Scaled inverse chi-squared distribution

Scaled inverse chi-squared
Probability density function
Cumulative distribution function
Parameters	$\nu > 0\,$ $\tau^2 > 0\,$
Support	$x \in (0, \infty)$
PDF	$\frac{(\tau^2\nu/2)^{\nu/2}}{\Gamma(\nu/2)}~ \frac{\exp\left[ \frac{-\nu \tau^2}{2 x}\right]}{x^{1+\nu/2}}$
CDF	$\Gamma\left(\frac{\nu}{2},\frac{\tau^2\nu}{2x}\right) \left/\Gamma\left(\frac{\nu}{2}\right)\right.$
Mean	$\frac{\nu \tau^2}{\nu-2}$ for $\nu >2\,$
Mode	$\frac{\nu \tau^2}{\nu+2}$
Variance	$\frac{2 \nu^2 \tau^4}{(\nu-2)^2 (\nu-4)}$ for $\nu >4\,$
Skewness	$\frac{4}{\nu-6}\sqrt{2(\nu-4)}$ for $\nu >6\,$
Ex. kurtosis	$\frac{12(5\nu-22)}{(\nu-6)(\nu-8)}$ for $\nu >8\,$
Entropy	$\frac{\nu}{2} \!+\!\ln\left(\frac{\tau^2\nu}{2}\Gamma\left(\frac{\nu}{2}\right)\right)$ $\!-\!\left(1\!+\!\frac{\nu}{2}\right)\psi\left(\frac{\nu}{2}\right)$
MGF	$\frac{2}{\Gamma(\frac{\nu}{2})}\left(\frac{-\tau^2\nu t}{2}\right)^{\!\!\frac{\nu}{4}}\!\!K_{\frac{\nu}{2}}\left(\sqrt{-2\tau^2\nu t}\right)$
CF	$\frac{2}{\Gamma(\frac{\nu}{2})}\left(\frac{-i\tau^2\nu t}{2}\right)^{\!\!\frac{\nu}{4}}\!\!K_{\frac{\nu}{2}}\left(\sqrt{-2i\tau^2\nu t}\right)$

The scaled inverse chi-squared distribution is the distribution for x = 1/s², where s² is a sample mean of the squares of ν independent normal random variables that have mean 0 and inverse variance 1/σ² = τ². The distribution is therefore parametrised by the two quantities ν and τ², referred to as the number of chi-squared degrees of freedom and the scaling parameter, respectively.

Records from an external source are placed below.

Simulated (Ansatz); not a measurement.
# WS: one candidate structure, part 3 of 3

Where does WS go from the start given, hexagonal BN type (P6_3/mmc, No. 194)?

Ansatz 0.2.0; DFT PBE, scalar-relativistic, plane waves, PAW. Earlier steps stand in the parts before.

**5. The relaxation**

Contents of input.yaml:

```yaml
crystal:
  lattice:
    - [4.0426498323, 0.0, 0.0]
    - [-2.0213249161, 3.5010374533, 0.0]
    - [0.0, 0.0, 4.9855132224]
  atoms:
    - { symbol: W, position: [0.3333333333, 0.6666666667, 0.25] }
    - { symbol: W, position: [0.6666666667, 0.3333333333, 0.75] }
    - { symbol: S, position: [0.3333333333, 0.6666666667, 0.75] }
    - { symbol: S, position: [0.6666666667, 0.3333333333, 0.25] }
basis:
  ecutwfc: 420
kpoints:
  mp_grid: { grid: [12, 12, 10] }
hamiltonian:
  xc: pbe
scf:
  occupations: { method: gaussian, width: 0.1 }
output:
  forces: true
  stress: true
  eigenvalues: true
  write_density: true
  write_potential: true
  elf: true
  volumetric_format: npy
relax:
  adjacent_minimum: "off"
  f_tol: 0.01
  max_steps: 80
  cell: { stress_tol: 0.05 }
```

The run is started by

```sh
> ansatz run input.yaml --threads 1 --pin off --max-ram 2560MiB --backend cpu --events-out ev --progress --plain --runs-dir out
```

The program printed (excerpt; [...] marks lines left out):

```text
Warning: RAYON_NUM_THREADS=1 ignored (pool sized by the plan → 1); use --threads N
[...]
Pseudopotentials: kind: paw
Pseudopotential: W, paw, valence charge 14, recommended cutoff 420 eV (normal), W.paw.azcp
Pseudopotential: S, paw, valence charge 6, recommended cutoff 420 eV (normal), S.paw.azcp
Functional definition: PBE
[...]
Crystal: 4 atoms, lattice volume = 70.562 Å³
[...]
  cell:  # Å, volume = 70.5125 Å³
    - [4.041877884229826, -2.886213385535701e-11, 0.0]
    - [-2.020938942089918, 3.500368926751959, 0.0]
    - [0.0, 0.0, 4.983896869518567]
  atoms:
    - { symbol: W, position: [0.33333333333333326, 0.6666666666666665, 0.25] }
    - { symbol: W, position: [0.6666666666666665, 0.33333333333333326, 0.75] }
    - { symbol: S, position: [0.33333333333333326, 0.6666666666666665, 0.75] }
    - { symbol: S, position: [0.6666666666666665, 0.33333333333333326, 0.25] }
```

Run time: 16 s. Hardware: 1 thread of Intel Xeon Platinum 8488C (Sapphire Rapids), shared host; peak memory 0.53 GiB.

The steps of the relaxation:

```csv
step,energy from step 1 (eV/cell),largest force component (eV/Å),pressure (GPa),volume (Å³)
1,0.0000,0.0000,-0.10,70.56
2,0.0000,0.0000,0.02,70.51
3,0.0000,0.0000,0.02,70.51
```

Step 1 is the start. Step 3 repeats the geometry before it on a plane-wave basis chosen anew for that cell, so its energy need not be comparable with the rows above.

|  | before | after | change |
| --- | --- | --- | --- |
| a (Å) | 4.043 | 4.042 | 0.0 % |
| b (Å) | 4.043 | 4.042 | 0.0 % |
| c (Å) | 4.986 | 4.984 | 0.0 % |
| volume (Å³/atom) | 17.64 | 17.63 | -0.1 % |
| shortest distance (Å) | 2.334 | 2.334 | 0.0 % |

This family of scaled inverse chi-squared distributions is closely related to two other distribution families, those of the inverse-chi-squared distribution and the inverse gamma distribution. Compared to the inverse-chi-squared distribution, the scaled distribution has an extra parameter τ², which scales the distribution horizontally and vertically, representing the inverse-variance of the original underlying process. Also, the scale inverse chi-squared distribution is presented as the distribution for the inverse of the mean of ν squared deviates, rather than the inverse of their sum. The two distributions thus have the relation that if

X \sim \mbox{Scale-inv-}\chi^2(\nu, \tau^2)

then

\frac{X}{\tau^2 \nu} \sim \mbox{inv-}\chi^2(\nu)

Compared to the inverse gamma distribution, the scaled inverse chi-squared distribution describes the same data distribution, but using a different parametrization, which may be more convenient in some circumstances. Specifically, if

X \sim \mbox{Scale-inv-}\chi^2(\nu, \tau^2)

then

X \sim \textrm{Inv-Gamma}\left(\frac{\nu}{2}, \frac{\nu\tau^2}{2}\right)

Either form may be used to represent the maximum entropy distribution for a fixed first inverse moment $(E(1/X))$ and first logarithmic moment $(E(\ln(X))$ .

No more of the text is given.